A memorable month. It began with the inaugural Poetry In Aldeburgh festival over the weekend of 4-6 November. I loved every minute of this from helping to set up the festival hub in the Garage Gallery, to eating freshly caught herrings on the beach courtesy of Caroline Wiseman and her log-burning stove in The South Lookout, to introducing Blake Morrison and Anne-Marie Fyfe for the opening reading the Friday evening and finally doing my own reading in the Jubilee Hall with Goldsmiths colleagues, Maura Dooley and Jack Underwood. There’s good write-up of the festival here.
Pam Johnson, Maura Dooley, Jack Underwood. Photographs by Greg Freeman
I’m delighted to have a poem in a new anthology, Lookout, Edited by Tamar Yoseloff, which was launched during Poetry in Aldeburgh and also had a London launch last Friday.
The week after the festival I was invited by a book group in Cambridge to be their guest at the meeting where they discussed my third novel, Taking In Water. This was such a privilege to hear what attentive readers had to say about my book. It’s wonderful the way in which a story takes on its own life. They asked searching questions about characters and where ideas had come from. I’d looked through my box of early research and surprised myself when I found a newspaper cutting that I’d clipped in 1999, way before I’d starting writing the story. It was a full-page photograph showing a hotel that was in danger of falling into the sea. Along the margin I’d written, No. 3 – A person living on the edge? A reminder to myself that if you follow a simple question, other questions will suggest themselves. From that first scribble a story of nearly 80,000 words grew.
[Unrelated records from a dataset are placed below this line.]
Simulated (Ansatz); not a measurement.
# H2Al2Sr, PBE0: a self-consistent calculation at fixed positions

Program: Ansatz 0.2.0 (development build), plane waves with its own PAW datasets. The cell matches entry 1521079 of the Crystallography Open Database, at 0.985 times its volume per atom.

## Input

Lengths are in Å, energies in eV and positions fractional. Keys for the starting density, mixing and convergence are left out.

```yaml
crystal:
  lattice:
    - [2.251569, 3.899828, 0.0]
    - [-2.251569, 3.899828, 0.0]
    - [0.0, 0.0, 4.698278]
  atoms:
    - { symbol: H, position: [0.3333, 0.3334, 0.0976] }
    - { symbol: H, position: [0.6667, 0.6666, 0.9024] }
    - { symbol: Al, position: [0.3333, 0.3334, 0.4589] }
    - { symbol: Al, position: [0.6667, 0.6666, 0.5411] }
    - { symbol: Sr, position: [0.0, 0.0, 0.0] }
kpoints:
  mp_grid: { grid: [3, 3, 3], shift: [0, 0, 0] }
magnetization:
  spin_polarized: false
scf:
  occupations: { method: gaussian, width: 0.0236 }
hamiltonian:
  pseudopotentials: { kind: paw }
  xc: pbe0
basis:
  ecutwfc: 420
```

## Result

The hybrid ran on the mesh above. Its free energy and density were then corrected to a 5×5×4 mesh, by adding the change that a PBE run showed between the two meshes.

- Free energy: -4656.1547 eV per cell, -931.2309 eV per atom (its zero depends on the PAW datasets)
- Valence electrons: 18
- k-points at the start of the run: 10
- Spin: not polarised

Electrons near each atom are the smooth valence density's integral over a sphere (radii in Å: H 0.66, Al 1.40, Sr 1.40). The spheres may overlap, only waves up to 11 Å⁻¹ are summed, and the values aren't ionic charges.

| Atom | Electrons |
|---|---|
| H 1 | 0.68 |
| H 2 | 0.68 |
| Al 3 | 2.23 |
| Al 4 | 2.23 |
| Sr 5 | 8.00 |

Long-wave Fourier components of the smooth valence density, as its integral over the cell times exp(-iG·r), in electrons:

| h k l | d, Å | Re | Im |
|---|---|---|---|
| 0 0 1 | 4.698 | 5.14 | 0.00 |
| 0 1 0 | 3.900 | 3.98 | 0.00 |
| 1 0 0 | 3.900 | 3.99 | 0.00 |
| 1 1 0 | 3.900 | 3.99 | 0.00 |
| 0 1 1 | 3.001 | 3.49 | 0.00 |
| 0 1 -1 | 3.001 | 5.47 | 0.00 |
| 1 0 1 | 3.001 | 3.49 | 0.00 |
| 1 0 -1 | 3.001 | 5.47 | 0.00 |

I’ve since had two more invitations to guest at book groups in 2017. It’s daunting but also fascinating.
Throughout the month I’ve been getting to know the work of my new students on the MA at Goldsmiths. It’s exciting to work with a writer at the start of novel. As well as steering the writer it’s a way of reminding oneself about how a novel gets written - more asking of questions. A bit like being a detective, you follow your curiosity. So much of a first draft is done in the dark, feeling your way.
Always mindful of keeping a balance between output and input, last week I did a workshop with visiting New Zealand poet, Bill Manhire. A fun day in which we explored the value of following the unplanned, the mistakes you make in drafting – where might they lead? Too much planning can shut things down. He offered this quote from Grace Paley, “Remain open and ignorant.” Not a bad mantra to take into December, to keep asking questions.